OK, so why is inn holding a locked vnode while it's sleeping for the
suspend?  That's pretty clear -- there's a vn_lock(vp) which happens to
be the vnode in question (0xc19af318) in vm_object_sync(), line 1022.

Now for the really hard question:  Fixes.  The obvious (but not so
elegant) fix is for the snapshot creation code to run under Giant,
which will hold vm_object_sync out at the correct place.

But that's *adding* Giant, which seems like a bad idea.

Also, it seems like this bug should be easily reproduced by having
a process do a lot of msync() while another creates snapshots.  I
don't have a box that's scratch enough to try running that on,
though.

>How-To-Repeat:

This is somewhat difficult to repeat.  Running innd on a system that
gets backed up daily causes the deadlock roughly once evey few weeks.

>Fix:

Kirk wrote:
Excellent detective work on your part. The invarient that is being
broken here is that you are never supposed to hold a vnode locked
when you call vn_start_write. The call to vn_start_write should
be done in vm_object_sync before acquiring the vnode lock rather
than later in vnode_pager_putpages. Of course, moving the
vn_start_write out of vnode_pager_putpages means that we have to
track down every other caller of vnode_pager_putpages to make sure
that they have also done the vn_start_write call as well.

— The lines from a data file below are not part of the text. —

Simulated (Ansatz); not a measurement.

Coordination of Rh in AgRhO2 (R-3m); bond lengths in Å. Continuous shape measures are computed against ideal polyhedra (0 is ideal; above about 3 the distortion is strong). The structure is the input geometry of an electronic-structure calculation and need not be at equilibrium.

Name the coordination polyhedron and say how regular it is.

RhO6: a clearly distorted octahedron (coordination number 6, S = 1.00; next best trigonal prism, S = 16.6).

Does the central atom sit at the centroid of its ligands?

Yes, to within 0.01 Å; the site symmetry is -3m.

Jeff Robertson has come up with a much cleaner way of dealing with
the suspension code that I believe he is using in the -current tree.
It puts a hook in the ufs_lock code that tracks the number of locks
held in each filesystem. To do a suspend, it blocks all new lock
requests on that filesystem by any thread that does not already
hold a lock and waits for all the existing locks to be released.
This obviates the need for the vn_start_write calls sprinkled all
through the system. I have copied Jeff on this email so that he
can comment further on this issue as he is much more up to speed
on it at the moment than I am.

Then I wrote:
I'm trying to decide which is a simpler hack-around -- do the Giant
thing, or pull the lock up a level and grep.  Opinions?

To which Kirk replied:
I would definite advocate the pull the lock up a level and grep
option as that is the "correct" solution. If for whatever reason
Jeff decides to stick with the vn_start_write approach, it will
be a solved problem rather than one that needs fixing. Plus we
really don't want to regress on Giant if we can help it.

Naturally, I haven't found the time to get my pull-up working,
a bad combination of job changes and the minor detail that the
vnode code is a bit ... shall we say ... complex?

>Release-Note:
>Audit-Trail:
>Unformatted: